New York state is home to the most segregated schools in the country, according to a new report from The Civil Rights Project at the University of California at Los Angeles.
Most black and Latino students in New York attend schools where less than 10 percent of students are white, the report found.
Segregation rates were even higher in the city's charter schools, with less than 1 percent of white enrollment at 73 percent of charter schools.
For the past two decades, the country has become more segregated for both African-American and Latino students, said Gary Orfield, The Civil Rights Project's Co-Director.
"New York City is leading that parade backwards towards the extreme isolation and very unequal schools, schools that are segregated by race and by poverty," Orfield said.
The study's authors explored trends in enrollment and segregation patterns from 1989 through 2011.
They found that the proportion of Asian and Latino students has nearly doubled since 1989. The changing demography and a lack of diversity-focused policy has resulted in persisting segregation patterns, said Senior Researcher John Kucsera.
The New York metro area represents almost 60 percent of the state's black students, and two-thirds of the state's Asian and Latino students, but only 10 percent of white students. Only 20 percent of the schools in this area were considered diverse.
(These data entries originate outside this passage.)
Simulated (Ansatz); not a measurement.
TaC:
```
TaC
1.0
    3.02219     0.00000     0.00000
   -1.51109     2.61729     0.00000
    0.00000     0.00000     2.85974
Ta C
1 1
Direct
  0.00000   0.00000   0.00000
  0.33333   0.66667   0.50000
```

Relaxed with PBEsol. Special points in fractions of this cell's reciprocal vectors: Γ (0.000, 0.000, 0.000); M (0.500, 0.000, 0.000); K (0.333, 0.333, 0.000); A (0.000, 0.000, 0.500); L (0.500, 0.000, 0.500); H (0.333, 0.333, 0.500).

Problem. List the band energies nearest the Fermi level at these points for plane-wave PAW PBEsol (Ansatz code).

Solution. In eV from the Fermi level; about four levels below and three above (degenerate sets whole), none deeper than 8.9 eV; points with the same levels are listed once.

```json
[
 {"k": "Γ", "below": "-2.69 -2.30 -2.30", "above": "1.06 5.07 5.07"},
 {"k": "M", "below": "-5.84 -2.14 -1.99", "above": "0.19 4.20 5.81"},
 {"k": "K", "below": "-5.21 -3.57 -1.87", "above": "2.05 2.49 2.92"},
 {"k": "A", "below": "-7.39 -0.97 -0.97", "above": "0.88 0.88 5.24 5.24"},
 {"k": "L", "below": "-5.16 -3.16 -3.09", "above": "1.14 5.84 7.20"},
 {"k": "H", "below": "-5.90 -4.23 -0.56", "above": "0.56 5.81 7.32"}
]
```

Of New York City's 32 community school districts, 19 of them had 10 percent or less of white students.
"In the 30 years I have been researching schools, New York state has consistently been one of the most segregated states in the nation — no Southern state comes close to New York," Orfield said.
Orfield and Kucsera say that "real integration" among students in multicultural societies is invaluable and can lead to greater academic achievement, future earnings and even better health outcomes for minority students.